You can have absentee ballots sent anywhere. That's what they are for. So what is to stop someone having your ballot sent to somewhere where you are not, with your personal information all over it?
You can have absentee ballots sent anywhere. That's what they are for. So what is to stop someone having your ballot sent to somewhere where you are not, with your personal information all over it?
I'm not sure how to answer this, because we're getting into a technical area I don't know enough about to argue. Can you have as many absentee ballots sent everywhere and anywhere? Can I call the elections board now and just say, "Yeah, this is Paul, I need a ballot sent here, here, there, here, there, there, here here and there" and then I can just mail them all in?
If so, then we really, REALLY need some way to ID voters.
If you were raised by wolves and crawled out to discover that there was an election, maybe you should sit this vote out since you probably have no idea what the fuck is happening and thus have no basis on which to make an informed decision.
I keep hearing that voter ID discourages low-information and disengaged voters from voting, and while I don't know how true that is it can only be a good thing, IMO.

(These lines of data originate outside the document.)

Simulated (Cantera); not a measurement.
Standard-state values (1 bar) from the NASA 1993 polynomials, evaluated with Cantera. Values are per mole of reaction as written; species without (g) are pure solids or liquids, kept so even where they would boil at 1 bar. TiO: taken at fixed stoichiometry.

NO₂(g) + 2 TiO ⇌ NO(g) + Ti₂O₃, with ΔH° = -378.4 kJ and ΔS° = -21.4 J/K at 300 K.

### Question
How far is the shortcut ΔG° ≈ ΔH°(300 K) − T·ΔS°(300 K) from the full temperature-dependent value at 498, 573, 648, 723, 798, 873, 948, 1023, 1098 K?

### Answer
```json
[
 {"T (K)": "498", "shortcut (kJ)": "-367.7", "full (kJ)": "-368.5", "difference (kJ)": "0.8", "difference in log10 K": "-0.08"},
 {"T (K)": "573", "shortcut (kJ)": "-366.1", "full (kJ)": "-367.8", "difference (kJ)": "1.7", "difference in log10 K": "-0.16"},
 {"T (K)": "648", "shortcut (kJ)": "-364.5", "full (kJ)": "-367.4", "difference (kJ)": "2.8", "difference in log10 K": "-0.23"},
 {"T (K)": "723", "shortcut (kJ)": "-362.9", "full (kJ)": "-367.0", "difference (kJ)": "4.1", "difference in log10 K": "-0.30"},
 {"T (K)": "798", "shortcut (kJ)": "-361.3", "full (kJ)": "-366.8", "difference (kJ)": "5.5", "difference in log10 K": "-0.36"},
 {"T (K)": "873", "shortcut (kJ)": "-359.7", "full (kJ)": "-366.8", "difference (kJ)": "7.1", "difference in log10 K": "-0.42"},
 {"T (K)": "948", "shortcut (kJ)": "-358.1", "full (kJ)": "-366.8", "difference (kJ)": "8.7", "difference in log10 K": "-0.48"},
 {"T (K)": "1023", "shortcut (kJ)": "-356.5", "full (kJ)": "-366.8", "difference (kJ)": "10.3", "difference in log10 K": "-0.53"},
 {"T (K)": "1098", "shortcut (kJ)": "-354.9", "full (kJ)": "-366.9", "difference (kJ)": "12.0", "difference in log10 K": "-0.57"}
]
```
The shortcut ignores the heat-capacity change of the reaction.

I keep hearing that voter ID discourages low-information and disengaged voters
And now you see why Dems object to it.
Not to worry, I just pull my TEAM lever. It's much easier than actually getting to know candidates or sifting through issues...
...duh!
If you're raised by wolves, who is your TEAM?
TEAM JACOB, of course.
I don't get it.
Consider yourself lucky.
Duh...the TEAM my parents were on.
God, you don't know nuthin, do you?
I will just pile on here and say that some of us ("FASCIST!") believe in requirements for voting that go beyond mere citizenship...
Agreed.
It may not be fascist to believe that, but it is inherently anti-liberty. If someone is expected to follow the laws of a republic, they should be able to participate it in regardless of their status as a property holder, level of education, gender, race, or whatever.
Why is it anti-liberty? Voting is a mandate for violence. Just as is the case with any exercise of violence, there is a right way and wrong way to employ it, and I don't see why meaningful restrictions on that exercise would be anti-liberty.
The Bill of Rights is inarguably an imposition on people determining the course of their government through majority vote.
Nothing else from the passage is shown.